❝ It is a post-financial-crisis myth that austerity-minded conservative governments always favor fiscal prudence, while redistribution-oriented progressives view large deficits as the world’s biggest free lunch. This simplistic perspective, while perhaps containing a grain of truth, badly misses the true underlying political economy of deficits.
The fact is that whenever one party has firm control of government, it has a powerful incentive to borrow to finance its priorities, knowing that it won’t necessarily be the one to foot the bill. So expect US President-elect Donald Trump’s administration, conservative or not, to make aggressive use of budget deficits to fund its priorities for taxes and spending…
❝ One only has to recall recent US economic history…to see the absurdity of claims that Republicans always aim to balance the budget while Democrats always try to spend beyond the country’s means. Back in the 1980s, conservative hero Ronald Reagan was willing to tolerate enormous deficits to fund his ambitious tax-cutting plans, and he did so in an era when borrowing wasn’t cheap.

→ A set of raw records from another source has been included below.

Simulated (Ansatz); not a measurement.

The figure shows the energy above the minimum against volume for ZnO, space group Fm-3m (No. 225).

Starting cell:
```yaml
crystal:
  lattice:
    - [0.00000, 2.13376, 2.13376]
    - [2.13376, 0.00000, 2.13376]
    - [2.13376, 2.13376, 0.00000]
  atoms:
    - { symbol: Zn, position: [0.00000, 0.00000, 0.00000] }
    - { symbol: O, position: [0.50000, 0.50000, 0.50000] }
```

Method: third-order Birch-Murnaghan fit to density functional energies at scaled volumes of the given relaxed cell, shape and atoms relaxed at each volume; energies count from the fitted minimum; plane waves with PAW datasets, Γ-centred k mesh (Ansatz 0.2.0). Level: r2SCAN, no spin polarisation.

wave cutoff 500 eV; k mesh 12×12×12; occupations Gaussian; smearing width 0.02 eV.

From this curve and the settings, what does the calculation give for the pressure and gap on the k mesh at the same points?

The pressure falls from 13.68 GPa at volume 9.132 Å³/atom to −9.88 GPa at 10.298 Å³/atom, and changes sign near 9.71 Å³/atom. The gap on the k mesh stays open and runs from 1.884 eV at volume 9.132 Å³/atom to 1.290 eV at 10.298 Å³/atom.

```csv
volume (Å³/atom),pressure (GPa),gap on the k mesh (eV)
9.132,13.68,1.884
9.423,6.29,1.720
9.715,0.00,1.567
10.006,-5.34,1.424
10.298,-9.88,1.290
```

In the early 2000s, another Republican president, George W. Bush, essentially followed Reagan’s playbook, again slashing taxes and sending deficits soaring. In 2012, at the height of the standoff between the Republican-controlled Congress and Democratic President Barack Obama over deficits and the national debt, Republican presidential candidate Mitt Romney proffered an economic plan that featured eye-popping deficits to finance tax cuts and higher military spending.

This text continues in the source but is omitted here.